Are there other musical legacies in your immediate family?
My mother has sang in the choir at her church for years, my grandfather was a pianist and my dad taught me how to play guitar and he was in rock and roll bands most of his life.
You appear to be an artist that puts her heart and soul passionately into any project you take on board. I’m intrigued with your work with Oklahoma City’s Rock’n’Roll Camp for Girls. How did this come about and what does it involve?
I had the opportunity to volunteer at both the Portland Oregon and Los Angeles Rock and Roll Camp for Girls and couldn’t stop thinking how my musical life might have been different if I was shown at a young age that girls and women can play any instrument and play it well, can run sound and set up gear. So in 2015 I teamed up with local female musicians and non-musicians to start a camp in Oklahoma. The response has been overwhelming! This July we will hold our second summer camp for 50 girls in the Oklahoma area. Most of the girls (aged 8-17) have never played an instrument until the first day of camp, they learn guitar, bass, drums, keys or vocals. Monday afternoon they form bands, we will have 10 brand new bands this year. The girls have band practice in the afternoon and collaborate with their tutors on writing a song that they will showcase on the Saturday after the camp is over. Last year we sold out two shows with about 800 people, not bad for your first gig! We also teach workshops that include self-defence, songwriting, positive self-image and screen printing your own band t-shirts. We aim to empower the girls showing that building each other up is so much more powerful than tearing each other down.

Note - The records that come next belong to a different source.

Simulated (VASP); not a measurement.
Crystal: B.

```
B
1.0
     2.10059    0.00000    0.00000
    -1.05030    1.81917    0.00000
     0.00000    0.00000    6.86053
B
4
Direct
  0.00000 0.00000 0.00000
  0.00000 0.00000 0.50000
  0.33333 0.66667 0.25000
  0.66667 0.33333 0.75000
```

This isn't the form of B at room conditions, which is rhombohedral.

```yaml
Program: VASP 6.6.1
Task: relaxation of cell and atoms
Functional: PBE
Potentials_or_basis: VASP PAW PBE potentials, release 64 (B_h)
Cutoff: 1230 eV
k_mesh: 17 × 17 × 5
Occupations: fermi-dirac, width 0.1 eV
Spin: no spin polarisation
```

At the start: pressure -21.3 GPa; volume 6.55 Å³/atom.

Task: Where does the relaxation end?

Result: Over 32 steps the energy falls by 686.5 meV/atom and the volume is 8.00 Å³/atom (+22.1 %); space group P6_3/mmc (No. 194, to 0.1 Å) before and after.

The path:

You wear your heart on your sleeve in proclaiming how proud you are of your home state. What makes Oklahoma so special for you?
I am at least a sixth generation Oklahoman and a Native American, Oklahoma is in my blood. I’m fortunate to travel the world but Oklahoma will always be my home.
How important is exposure in Europe and the UK to an artist like yourself?
I think it’s really important. I’ve noticed that fans at home are far more impressed when I play in London than when I play Kansas, I’m more impressed too! I’ve also loved how Europeans love Americana music and music from Oklahoma. At every show I’ve played in Europe so far the audience is silently listening and really enjoying the music. I can’t wait to come back!